Tata Motors to convert DVR shares to ordinary

Tata Motors Ltd has announced its intention to simplify its capital structure through a Scheme of Arrangement. As part of this scheme, the company plans to reduce and cancel its ‘A’ Ordinary shares. Additionally, in exchange for every 10 ‘A’ Ordinary shares with a face value of INR 2, the company will issue 7 fully paid-up new Ordinary shares, also with a face value of INR 2. This issuance will serve as consideration for the reduction of the ‘A’ Ordinary shares.

To facilitate the smooth transfer of consideration, the company will establish a trust before the Scheme takes effect. This trust will act on behalf of the relevant shareholders as outlined in the Scheme and receive the new Ordinary shares from the company. Once specific obligations, including taxes and other actions specified in the Scheme, are fulfilled, the trust will distribute the remaining new Ordinary shares to the relevant shareholders in accordance with the terms of the Scheme.

Here are the key points and impact of the Scheme:

1. Approval: The Board of Tata Motors Ltd has already given its approval for the Scheme of Arrangement, which includes the capital reduction of the ‘A’ Ordinary shares and the issuance of Ordinary shares as consideration for the reduction.

2. Premium Consideration: The Capital Reduction Consideration represents a 23% premium over the price of the ‘A’ Ordinary shares.

3. Value Accretive: By reducing the number of outstanding equity shares by 4.2%, the Scheme is expected to be value accretive for all shareholders.

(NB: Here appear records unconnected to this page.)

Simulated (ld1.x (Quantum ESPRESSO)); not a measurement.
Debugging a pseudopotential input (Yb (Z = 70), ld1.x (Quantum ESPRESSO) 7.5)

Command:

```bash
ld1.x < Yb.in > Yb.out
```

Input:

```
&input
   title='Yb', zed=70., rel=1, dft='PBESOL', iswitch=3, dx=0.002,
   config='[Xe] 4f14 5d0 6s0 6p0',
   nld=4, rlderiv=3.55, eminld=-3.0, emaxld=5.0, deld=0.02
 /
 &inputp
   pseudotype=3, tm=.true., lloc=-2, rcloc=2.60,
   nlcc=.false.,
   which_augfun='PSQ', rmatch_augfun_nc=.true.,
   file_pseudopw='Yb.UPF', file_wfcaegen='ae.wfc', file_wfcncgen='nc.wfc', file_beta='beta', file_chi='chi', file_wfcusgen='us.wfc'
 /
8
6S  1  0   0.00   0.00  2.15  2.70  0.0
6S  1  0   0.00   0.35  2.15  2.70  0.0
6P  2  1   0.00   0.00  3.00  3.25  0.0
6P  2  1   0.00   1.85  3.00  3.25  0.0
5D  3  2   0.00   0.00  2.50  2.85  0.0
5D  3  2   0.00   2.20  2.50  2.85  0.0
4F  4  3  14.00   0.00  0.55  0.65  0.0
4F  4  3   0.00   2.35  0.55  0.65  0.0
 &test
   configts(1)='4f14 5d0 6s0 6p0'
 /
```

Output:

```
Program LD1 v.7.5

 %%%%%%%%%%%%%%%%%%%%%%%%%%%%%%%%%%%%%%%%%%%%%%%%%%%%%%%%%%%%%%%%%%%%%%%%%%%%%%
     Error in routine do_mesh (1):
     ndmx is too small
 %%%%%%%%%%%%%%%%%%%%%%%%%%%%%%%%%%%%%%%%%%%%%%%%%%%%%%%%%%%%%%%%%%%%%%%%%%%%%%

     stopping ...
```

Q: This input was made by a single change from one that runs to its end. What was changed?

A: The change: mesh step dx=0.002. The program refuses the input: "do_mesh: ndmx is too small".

4. Simplification of Securities: The termination of the ADS program and the proposed capital reduction of ‘A’ Ordinary shares will lead to the consolidation of all traded equity securities of Tata Motors into Ordinary shares, which will be listed exclusively on NSE and BSE.

5. Historical Background: The ‘A’ Ordinary shares were initially issued by TML in 2008 and have been subject to regulatory changes. Currently, they trade at a discount of approximately 43% compared to Ordinary shares.

6. Independent Oversight: The Scheme involves the establishment of a Trust with an independent third party acting as a Trustee to ensure compliance with applicable laws and oversee the necessary actions for the Scheme’s implementation.

7. Approvals: The implementation of the Scheme is contingent upon obtaining regulatory and shareholder approvals.

For this transaction, PWC will serve as the independent registered valuer, while Citigroup and Axis Capital will provide fairness opinions for the ‘A’ Ordinary and Ordinary shareholders, respectively. Cyril Amarchand Mangaldas is acting as the legal advisor to TML for this significant undertaking.

Axis Capital, known as India’s Preferred Investment Banking & Institutional Equities Partner, has provided the Fairness Opinion, expressing its endorsement of the Scheme.